Monday, September 11, 2006

The Cross, the Crescent and the Glories of This World

"To you I will give their glory and all this authority; for it has been given over to me, and I give it to whomever I please."

Not that long ago in an online political discussion forum, another Orthodox Christian poster raised the question of why Islam is the fastest growing religion on earth. The answer I proposed makes the words of the Evil One to Our Lord as reported in St. Luke's Gospel, a fitting starting point for a meditation on this, the fifth anniversary of the attacks of September 11, 2001:

. . .at a material level, birthrate; at a noetic level, Islam is a nearly perfect demonic lie consonant with the interests of the prince of this world--it mingles appeals to all of the eight grievous vices catalogued by St. John Cassian (lust and gluttony in Mohammed's picture of 'paradise'; lust, wrath, and avarice in its promise of war-spoils; sloth in its fatalism; and pride, self-esteem, and (since they started losing to the West) envy in their haughty concern for every imagined slight to Islam or their 'prophet') with little fragments of true piety copied from our Orthodox traditions (prayer five times a day is the hours and compline, prostrations in prayer, women covering their heads).
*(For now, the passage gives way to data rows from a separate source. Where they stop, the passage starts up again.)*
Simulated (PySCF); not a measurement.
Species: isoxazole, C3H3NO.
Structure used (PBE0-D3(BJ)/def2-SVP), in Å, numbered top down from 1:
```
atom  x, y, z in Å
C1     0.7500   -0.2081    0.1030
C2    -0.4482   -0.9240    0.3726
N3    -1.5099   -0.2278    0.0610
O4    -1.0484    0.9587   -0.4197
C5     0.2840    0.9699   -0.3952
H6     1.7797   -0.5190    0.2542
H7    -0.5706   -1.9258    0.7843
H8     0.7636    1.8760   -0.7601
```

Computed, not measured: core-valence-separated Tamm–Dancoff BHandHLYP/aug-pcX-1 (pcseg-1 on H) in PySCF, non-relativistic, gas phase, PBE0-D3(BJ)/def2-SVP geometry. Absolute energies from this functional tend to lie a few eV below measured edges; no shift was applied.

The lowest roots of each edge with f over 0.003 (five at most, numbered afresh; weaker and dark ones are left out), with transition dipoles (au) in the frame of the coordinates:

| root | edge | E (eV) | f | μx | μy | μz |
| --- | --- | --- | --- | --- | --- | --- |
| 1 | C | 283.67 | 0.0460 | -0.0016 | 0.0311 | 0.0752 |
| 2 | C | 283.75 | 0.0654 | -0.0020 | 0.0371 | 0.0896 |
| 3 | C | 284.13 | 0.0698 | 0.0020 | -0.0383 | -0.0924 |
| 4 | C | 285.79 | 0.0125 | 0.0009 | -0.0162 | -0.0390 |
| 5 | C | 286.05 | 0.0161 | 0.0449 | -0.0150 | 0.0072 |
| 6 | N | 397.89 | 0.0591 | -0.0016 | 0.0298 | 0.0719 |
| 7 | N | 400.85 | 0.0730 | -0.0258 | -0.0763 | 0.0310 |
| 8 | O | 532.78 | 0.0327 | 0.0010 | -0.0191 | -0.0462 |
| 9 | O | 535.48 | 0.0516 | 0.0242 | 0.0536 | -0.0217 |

This observation will doubtless offend many readers. Muslims surely because I have asserted that theirs is a doctrine of demons, but could they really, in all honesty, expect an Orthodox Christian who sings weekly, "we have found the True Faith, worshipping the Undivided Trinity, who has saved us" to hold otherwise? It surely also offends those who fancy that "all religions are ways to God."

I make no apologies to Muslims offended by my observation. A call to repentance is an expression of love. Even if you do not fully repent and embrace the Gospel of Christ, but remain adherents of Mohammed's teachings (after all, prayer five times daily is the equal of our monks, and falling prostrate before Our Creator is certainly fitting), at least repent of the fatalistic sloth that made the ummah slide further and further behind the West in scientific and economic development over the past five centuries, and of envy--the West's lead began while a Caliph still sat on the Sultan's throne in Constantinople--the downtrodden state of Muslims is of your own making, not an imposition from afar.

To others offended, I do make some apology. As an Orthodox Christian, I am simultaneously able to firmly hold that Christ is the Way, the Life and the Truth, that no man comes to the Father, but through Him, and to believe that all religions have some truth.

Indeed I have pointed to true aspects of Islam--aspects borrowed from Holy Orthodoxy.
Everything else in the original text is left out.